Cooperatives have been asked to fast-track strategies to enhance capital retention through expanding credit provision to members.

The loan provision to members in the Sacco subsector currently stands at between 10 per cent and 11 per cent, but the financial institutions have the capability of increasing it to more than 15 percent annually.

Director-In-Charge of the Cooperative Banking Division at the Cooperative Bank of Kenya, Vincent Marangu, called upon credit unions to work on plans to boost retained earnings, according to global practices.

Speaking during the 4th Annual Cabinet Secretary for Cooperatives and MSME’S Consultative Forum with co-operative movement stakeholders in Naivasha, the Director said that Saccos currently are able to earn between five percent and six per cent of their gross earnings.

“When we look at our SACCO sub-sector, one of the things we are challenging ourselves with is how do we expand affordable credit to our members? and though the role is done well, we are seeing loan growth in the sector just averaging 10 to 11 percent year in, year out. this should not be adequate, but we should strive to move to heights of 15 per cent,” he observed.

Marangu said that the World Cooperative Monitor (WCM) Report 2025, the 13th Edition that was recently released by the International Cooperative Alliance (ICA) and the  European Research Institute on Cooperative and Social Enterprises (EURICSE), should be a wake-up call, considering that among the 300 highlighted cooperatives in the world, globally, there is no cooperative in Africa that is featured in terms of turnover.

According to the Report, the top 300 global co-ops and mutuals revealed a combined USD 2.79 trillion turnover (based on 2023 data), with agriculture, insurance, and retail dominating sectors.  The Report emphasizes co-ops’ vital role in economic stability, job creation, and sustainable development.

Leading sectors as cited by the Report, include agriculture (35.7 per cent), insurance (31.7 per cent), and wholesale/retail (18 per cent), which dominate, accounting for over 80 per cent of the impact.

Marangu stated that the Kenya cooperative movement, therefore, needs to extend more investment with a view to fully exploit the endowed potential.
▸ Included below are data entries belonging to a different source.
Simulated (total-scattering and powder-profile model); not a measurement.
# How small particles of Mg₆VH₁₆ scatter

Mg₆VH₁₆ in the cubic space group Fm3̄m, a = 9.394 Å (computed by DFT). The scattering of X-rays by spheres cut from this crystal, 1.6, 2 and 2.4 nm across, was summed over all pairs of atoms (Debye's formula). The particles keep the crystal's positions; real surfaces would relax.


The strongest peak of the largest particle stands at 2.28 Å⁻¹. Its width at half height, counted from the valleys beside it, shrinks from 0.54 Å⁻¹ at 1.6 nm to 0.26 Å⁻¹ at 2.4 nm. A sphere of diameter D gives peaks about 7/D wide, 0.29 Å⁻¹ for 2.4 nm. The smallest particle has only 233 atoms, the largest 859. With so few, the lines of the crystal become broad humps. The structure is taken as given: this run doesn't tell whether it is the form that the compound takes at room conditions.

The Kenya cooperative movement is rated position one in Africa in terms of deposits and membership and position seven globally, but the respective cooperative institutions, especially the financial cooperatives, are still lagging behind credit unions in America and Europe.

“This means consolidating businesses such as housing, dairy, agriculture, transport, hardware, and real estate. Equally, this can be achieved through creating great entities that can endure global cutthroat competition and further enhance product innovation,” he added.

Marangu, however, said that all is not lost, as Coop Bank in Kenya was appraised under the financial services category among other financial institutions globally that provide banking and financial intermediation services and ranked among 10 commercial banks.

The WCM Report 2025 rated the Cooperative Bank in position nine out of the top 300 cooperative financial institutions on high turnover, over gross domestic product per capita, demonstrating an extension of significant input in economic development,” he said.

The Coop Bank recorded USD 217,873 in banking income/GDP per capita in 2023, with Groupe Crédit Agricole from France leading with USD 870,851, followed by Cooperative Financial Network Germany (BVR) with USD 727,318.

The Director stated that the rating of the Bank demonstrates the strength and continuous growth of Kenya’s multibillion cooperative sector.

“Our Bank, which has been the engine of the cooperative movement in the country since the 1960s, has recorded an exemplary performance, owing to a strong and well-steered cooperative movement,” said Marangu.

Cooperative Alliance of Kenya (CAK) Chief Executive Officer (CEO) Daniel Marube emphasised the need to take stock in the sector with a view to identifying gaps derailing growth.

“Kenya’s cooperative sector has made great strides in the world. However, the sector stakeholders need to pursue serious dialogue to address emerging gaps, mainly lack of affordable credit services, low extension services, and expensive farm inputs,” said Marube.

He observed impressive performance in the sector has been realised through trust and confidence attributes he said need to be upheld.

“We have invested greatly in addressing challenges, mainly good governance, affordable financial services, and boosting extension services.  The cooperative sector is a key ingredient for growth,” Marube said.

During the three-day forum, Marube said, “We will see stakeholders in the cooperative movement challenging each other and sharpening their skills in order to be good custodians and good governors of SACCO member resources.”

“our goal is to build strong cooperative institutions through which our members can access affordable financial services, develop the culture of savings, and therefore build wealth through their entrepreneurial activities that individually they are taking,” Marube noted.

The 4th Annual Cabinet Secretary for Cooperatives and MSME’s Consultative Leaders Forum taking place this week and organised by CAK, is running under the theme “Shaping the Future of Co-operatives: Leadership, Innovation, and & Sustainable Growth.”

CAK represents all registered co-operative societies under the Co-operative Societies Act, spanning National Co-operative Organizations, Co-operative Unions, and Primary Co-operative Societies. Collectively, the Movement serves over 14 million Kenyans, mobilising savings of more than Sh 800 billion, which is about 30 percent of national savings, and standing as a critical pillar of Kenya’s socio-economic growth.